The electricity tool is the thing to use. It lays down wire segments, which will end in a hockey puck shaped round connection.
Be aware that a power item or station can only have one wire leading to it. There's also no need to make a loop, like real world electrical system. You can lay down a single track if you plan it correctly, and then make offshoot branches from the connectors.
The kind of pro way to do it is lay down wires that go (for example) from the middle of a wall segment to the middle of the next wall. Place them along the top of walls, or the bottom, up to your tastes and what you think looks "clean".
Each will have the round puck connector where they join. You can target the round puck and start a new wire segment that leads down, up, etc to another location. Think of the round pucks as wall plugs, sort of. When you're laying down these short segments, think of them as semi-permanent. They're going to remain there forever. You will add, delete, or change the short branches that split off from this main wires.

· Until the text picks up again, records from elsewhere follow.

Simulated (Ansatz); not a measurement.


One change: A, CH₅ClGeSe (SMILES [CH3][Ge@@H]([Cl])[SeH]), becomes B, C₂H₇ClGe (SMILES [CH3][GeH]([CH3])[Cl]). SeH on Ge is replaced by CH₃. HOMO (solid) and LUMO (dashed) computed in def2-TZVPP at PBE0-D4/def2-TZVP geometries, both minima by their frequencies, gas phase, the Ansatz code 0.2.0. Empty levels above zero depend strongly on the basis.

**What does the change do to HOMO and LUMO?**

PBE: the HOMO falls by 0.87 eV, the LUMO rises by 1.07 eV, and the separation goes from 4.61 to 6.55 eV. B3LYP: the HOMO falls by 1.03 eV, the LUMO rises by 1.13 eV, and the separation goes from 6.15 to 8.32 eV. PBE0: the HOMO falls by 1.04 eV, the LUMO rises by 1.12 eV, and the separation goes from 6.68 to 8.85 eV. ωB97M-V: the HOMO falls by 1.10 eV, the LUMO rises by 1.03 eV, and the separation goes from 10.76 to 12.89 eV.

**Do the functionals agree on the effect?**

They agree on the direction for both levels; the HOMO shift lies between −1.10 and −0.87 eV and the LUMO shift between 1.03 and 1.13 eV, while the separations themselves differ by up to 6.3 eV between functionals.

Only do this in rooms that you plan to have a LOT of crafting stations or items that need power. The more segments you have the more it will impact performance. So if you're running power across a cave or something, make the segments much longer.
Also, NEVER stretch the wire out as long as you possible can. You hit the max length limit, back it up a bit. If you have segments at max length, sometimes on load-in, the game recalculates the length, and decides it's too short to reach the connector. And you end up with a break in the power there. They will LOOK like they connect, but they don't anymore.
You need a power supply, water wheel- wind turbine-or solar panel. Ideally connected to a battery then to the device or devices you want to power. Don't forget to turn everything on.
Still having a hard time figuring out the mechanics. I have wire connectors all over my floor and walls hooked to nothing. After rereading the thread I guess you hook one thing up to the powere source and go from that hub?...
Devices can only have a single connection. with the wire tool, point it at the biofuel generator and it should get a white outline, click to bind the start of the power connector to the generator, then connect that to one of your power network nodes.
Then do the same with any devices that need power.
Couple of tips, you can run power cables under floors (between foundations and floors). So you can lay power on the foundations, bring up some power connectors to the walls where you will have your devices, and then put the floors on.
If you have a power cable laid, there will be a washer looking node at each end. If you try to lay a new section of cable and click from the node, it will lay a curved cable that may bend around through walls. Instead if you start laying from the other end and select the node second, it will lay a straight cable from the point you clicked to the node.
Maybe try picking up the generator, removing any power connectors that were under it, place it again, and then try connecting it to your power network per above.
https://steamcommunity.com/app/1149460/discussions/0/4033601393695500237/?tscn=1703702822
Everything else is well written above by william_es. Each bench has only its own connection. Each ‘washer’ is a ‘distribution box’ - ‘electrical panel’ - ‘wire connection point’. All electrical consumers are connected only to the ‘washer’.
Personally, I pull one wire from the ‘power station’ into the house, and then make a ‘chain’ of ‘washers’, and then I start connecting everything else to this ‘chain’. The screenshots in the link are basically the same.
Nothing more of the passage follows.